The 29-year-old is not blessed with great communication skills. That is not to say he is inarticulate, just that he often chooses not to articulate. Seldon has suffered the slings and arrows of outrageous media coverage and wears his wounds like a badge. Interviews are often refused and he has been called "sensitive to the point of paranoia". He is, at least, complex.

Seldon served a four and a half year jail term for an armed robbery committed as a 16-year-old on the Atlantic City Boardwalk, outside a casino where his name would later appear in lights. "I was trying to decide whether crime was what I wanted to get into, but it wasn't," he said. Indeed, imprisonment turned his life around. While incarcerated he learned to box, winning the New Jersey state prison super-heavyweight title in 1986.

But the major spur to his rehabilitation and eventual success was the shame he felt in disappointing his mother. One of three children raised in a one-parent family, Seldon bitterly regrets that Joan Graham died before she could see her son become a world champion.

"As soon as he got back to New Jersey he went to the cemetery and laid the belt across her grave so she would know what he did," his manager, Rocco DePersia, a New Jersey lawyer, said.

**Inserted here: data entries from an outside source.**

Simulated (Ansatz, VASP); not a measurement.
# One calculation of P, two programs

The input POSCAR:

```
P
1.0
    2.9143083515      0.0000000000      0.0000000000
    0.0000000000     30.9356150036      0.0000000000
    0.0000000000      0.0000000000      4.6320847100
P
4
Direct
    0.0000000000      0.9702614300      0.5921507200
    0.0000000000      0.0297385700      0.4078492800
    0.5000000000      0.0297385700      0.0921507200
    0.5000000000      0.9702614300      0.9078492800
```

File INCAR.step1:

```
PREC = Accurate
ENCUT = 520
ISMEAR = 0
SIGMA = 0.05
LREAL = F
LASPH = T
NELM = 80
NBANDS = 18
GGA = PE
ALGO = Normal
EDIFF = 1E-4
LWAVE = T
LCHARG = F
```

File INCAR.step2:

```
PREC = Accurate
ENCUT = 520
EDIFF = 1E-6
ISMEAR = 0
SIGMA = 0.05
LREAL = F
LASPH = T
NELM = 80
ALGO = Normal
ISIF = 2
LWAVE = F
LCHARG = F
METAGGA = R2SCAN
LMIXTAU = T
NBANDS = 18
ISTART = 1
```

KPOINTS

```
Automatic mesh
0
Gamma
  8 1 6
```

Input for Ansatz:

Success came late for Seldon, and after several setbacks. He was 28 when he surprisingly stopped Tony Tucker to win the vacant WBA title in April 1995. While his attitude towards the media has softened as his championship reign has unfolded, his distrust is still apparent. Seldon recalls vividly how he was branded a weak-chinned waster after successive stoppages by Oliver McCall and Riddick Bowe in 1991, two of the three losses he has suffered in 36 fights.

"A lot of the print media are locked in a time zone of 1991, when Bruce had those two bad fights," DePersia said. "Because Bruce hasn't been on TV the public haven't seen the way he has put his career back together."

It was a career that was going off the rails. Seldon was 18-0 as a professional before running into McCall, who used the victory as a springboard to the World Boxing Council championship. At the time, the pair were evenly matched - as party animals, if not as fighters. McCall's excesses are legend, but Seldon was once his equal. At 4am on the day he would fight McCall, Seldon could be found in a night club, having escaped through a window at his training camp. Unsurprisingly, he ran out of gas in the ninth round that evening.

Seldon was devastated by the defeat. McCall was nothing more than a sparring partner in those days and Seldon began to question his own worthiness to compete with top heavyweights. "And that played a major part in the Bowe fight," DePersia said.

Bowe destroyed Seldon in one round and the career of the "Atlantic City Express", as Seldon is nicknamed, seemed to have been derailed. Seldon, for all his fabulously muscled physique, lacked the desire and the chin, the media decided.

Where some fighters can shrug off personal problems and self-doubt, Seldon appears unable to follow suit. Seldon's other loss, to Tony Tubbs, was his first fight after the death of his long-time trainer, Carmen Graziano. Seldon argues that he was unable to focus under those circumstances.

Today, there appears to be an added maturity in the father of two sons who now lives in Gloucester township, New Jersey. Seldon has built a nine-fight unbeaten run since the defeat by Tubbs, all wins inside the distance. But now he faces by far his greatest test against Tyson, a 25- 1 on favourite whose menacing aura can destroy all but the strongest psyches before a punch has been thrown.

DePersia says Seldon will not freeze, citing the WBA champion's prison experiences as evidence. "In a place of bad men, Bruce was one of the baddest," he said. But in the early hours of Sunday morning Seldon will come face to face with "The Baddest Man on the Planet", and his new-found self-belief will be put to the acid test.